It was a breath of fresh air to see The Unthanks (well, three of them) stripped back to unaccompanied vocals. The purity of their singing in the gorgeous acoustic of Union Chapel made for a surprisingly varied and joyful evening. There was good support from Lau’s Aiden O’Rourke & Kit Downes with their fiddle & harmonium instrumentals inspired by a book of short stories.

Classical Music

It takes a big imagination to see a 425-year-old accapella vocal cycle as suitable for staging, but Peter Sellers has one, and I have to say it worked. Los Angeles Master Chorale, dressed in shades of grey, moving around the stage as they sang, made Lasso’s Lagrime di San Pietro at Barbican Hall so much more emotional and captivating, even for a non-believer!

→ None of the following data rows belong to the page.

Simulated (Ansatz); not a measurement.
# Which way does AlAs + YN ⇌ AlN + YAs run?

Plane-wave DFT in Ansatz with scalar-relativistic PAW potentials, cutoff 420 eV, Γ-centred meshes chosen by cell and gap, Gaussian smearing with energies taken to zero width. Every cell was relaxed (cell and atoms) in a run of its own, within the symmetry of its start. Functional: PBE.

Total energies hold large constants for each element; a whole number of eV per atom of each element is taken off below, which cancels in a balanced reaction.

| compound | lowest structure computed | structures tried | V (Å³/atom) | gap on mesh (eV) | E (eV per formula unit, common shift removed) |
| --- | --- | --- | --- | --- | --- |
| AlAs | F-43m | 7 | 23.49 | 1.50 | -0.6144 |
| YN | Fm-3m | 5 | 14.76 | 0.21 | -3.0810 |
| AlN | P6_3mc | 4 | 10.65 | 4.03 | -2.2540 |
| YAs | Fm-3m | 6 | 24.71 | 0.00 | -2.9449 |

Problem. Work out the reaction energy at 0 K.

The month ended on a real high with Il Pomo d’Oro‘s concert performance of Handel’s Agrippina at the Barbican with a cast to die for led by Joyce DiDonato. They brought out all the humour and Joyce in the titular role was every inch the manipulative Empress. For once the attempts at characterisation worked brilliantly. In a lifetime of Handel opera-going, this was a highlight.

Dance

There was some stunning visual imagery in Yang Liping – Rite of Spring at Sadler’s Wells, but it was more posing than dancing, very episodic and difficult if not impossible to follow the narrative. The best of Stravinsky’s suite was left out (the last movement) and the false endings became tiresome, as did the milking of bows!

Film

I was worried the combination of biography and fantasy wouldn’t work, but Rocketman proved me wrong. Seven or eight years ago I was impressed by Taron Egerton in the Stephen Sondheim Student Performer of the Year competition. He didn’t win, but he got my vote, and here he is as Elton John. Definitely a film I’d recommend.

Art

The Stanley Kubrick exhibition at the Design Museum is a fascinating collection of scripts, props, costumes, storyboards, cameras, posters and film clips covering his long but not particularly prolific career. Attention to detail and quality were clearly more important than quantity of output. A genius who made just ten major films but left an enduring legacy.

London is full of blockbusters at the moment and this month, as well as Kubrick, it was Leonardo da Vinci: A life in Drawings at the Queen’s Gallery. There were a lot of them – portraits, anatomical subjects, buildings, plants, some sketches and some maps; little fully finished, but they added up to paint a picture of an extraordinarily talented man.

Swinging London: A Style Revolution at the Fashion Museum trod similar ground to Mary Quant at the V&A but a bit broader, and if anything I preferred it. The Chelsea Set, let by Terence Conran and Mary Quant, certainly had an impact, but I was surprised to see painter John Minton, sculptor Edward Paolozzi and Bernard & Laura Ashley amongst them. All very nostalgic.

Two small exhibitions of modern abstract art at White Cube Bermondsey proved colourful and rather cheery, though you wouldn’t say they were that original. Sarah Morris: Machines do not make us into Machines was very geometric and loud whilst Zhou Li’s Original State of Mind was softer, more organic and impressionistic. I found them both uplifting, though.